Confident in her abilities

Alexina’s enthusiasm for her craft is palpable, and she exudes the quiet confidence of someone completely at home with their abilities. “I get the same reaction whenever I show my fabrics,” she said. “It’s ‘Oh my God, that’s so gorgeous; how do you do that?’” Her process involves hand painting right onto the silkscreen, so that while the pattern repeats, the coloration does not. It means that nearly every yard of fabric is different. “I used to guard the ‘secret’ closely, but it turns out that it is a skill I possess; it isn’t just a process.”

Alexina’s technique produces fabric so unique, so impressive, that when she showed her college portfolio to world-renowned fabric designer Peter Fasano at a job interview, he refused to hire her—instead he insisted that she start her own company.

“Peter took me under his wing, introduced me to the right people, and was instrumental in getting my business off on the right foot,” she explained.

“But I’ve always believed that you create your own success. I knew I was going to make it on my own when I cold-called the biggest showroom in New York City. They fell in love with my work, and signed me up. That told me the fabrics were speaking for themselves; it wasn’t just Peter’s connections.”
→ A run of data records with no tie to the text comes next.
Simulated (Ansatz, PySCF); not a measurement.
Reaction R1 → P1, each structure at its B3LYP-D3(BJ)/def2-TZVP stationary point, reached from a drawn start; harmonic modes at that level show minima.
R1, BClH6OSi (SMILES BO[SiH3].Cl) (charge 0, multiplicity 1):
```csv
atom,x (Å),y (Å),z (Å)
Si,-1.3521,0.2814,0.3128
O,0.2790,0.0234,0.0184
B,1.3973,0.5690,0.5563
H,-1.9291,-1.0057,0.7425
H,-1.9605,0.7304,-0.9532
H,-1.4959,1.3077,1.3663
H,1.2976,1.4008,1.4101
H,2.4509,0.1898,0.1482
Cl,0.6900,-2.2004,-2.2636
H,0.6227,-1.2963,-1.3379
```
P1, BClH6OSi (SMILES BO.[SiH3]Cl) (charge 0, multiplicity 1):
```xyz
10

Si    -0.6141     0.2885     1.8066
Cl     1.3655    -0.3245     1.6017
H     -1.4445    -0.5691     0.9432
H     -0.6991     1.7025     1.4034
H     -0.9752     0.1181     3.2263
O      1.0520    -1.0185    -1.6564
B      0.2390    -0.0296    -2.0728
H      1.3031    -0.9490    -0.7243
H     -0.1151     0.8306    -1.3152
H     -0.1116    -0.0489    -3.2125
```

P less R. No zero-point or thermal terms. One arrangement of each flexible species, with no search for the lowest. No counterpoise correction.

"Piey - Indigo" is developed using Ellisha's mixed media process.

Learning her craft at UMassD

Her collections are available in seven showrooms across the country, which is “a very big deal,” said Hamlin. “Establishing your own business so soon after graduation is rare; having your fabrics featured in seven showrooms is unheard of, and she is far from done growing. But it’s hardly surprising; she was the consummate textile design student. Refined. Meticulous. She did everything well and thoughtfully.”

Alexina said, “My time at UMass Dartmouth was great. They not only taught me how to do my craft—how to screen print—but I learned there’s an actual history to fabrics. So when I reference an 18th-century Ottoman design in my work, because of its history, it makes the design relatable—familiar and comfortable. It is successful to the eye.”

What’s next? “I will be launching an e-commerce site soon, so people can purchase my fabrics online. I don’t see manufacturing in my future—I’ve always had the desire to work with my hands; I’m a fan of the process. I like to start and finish everything I do.”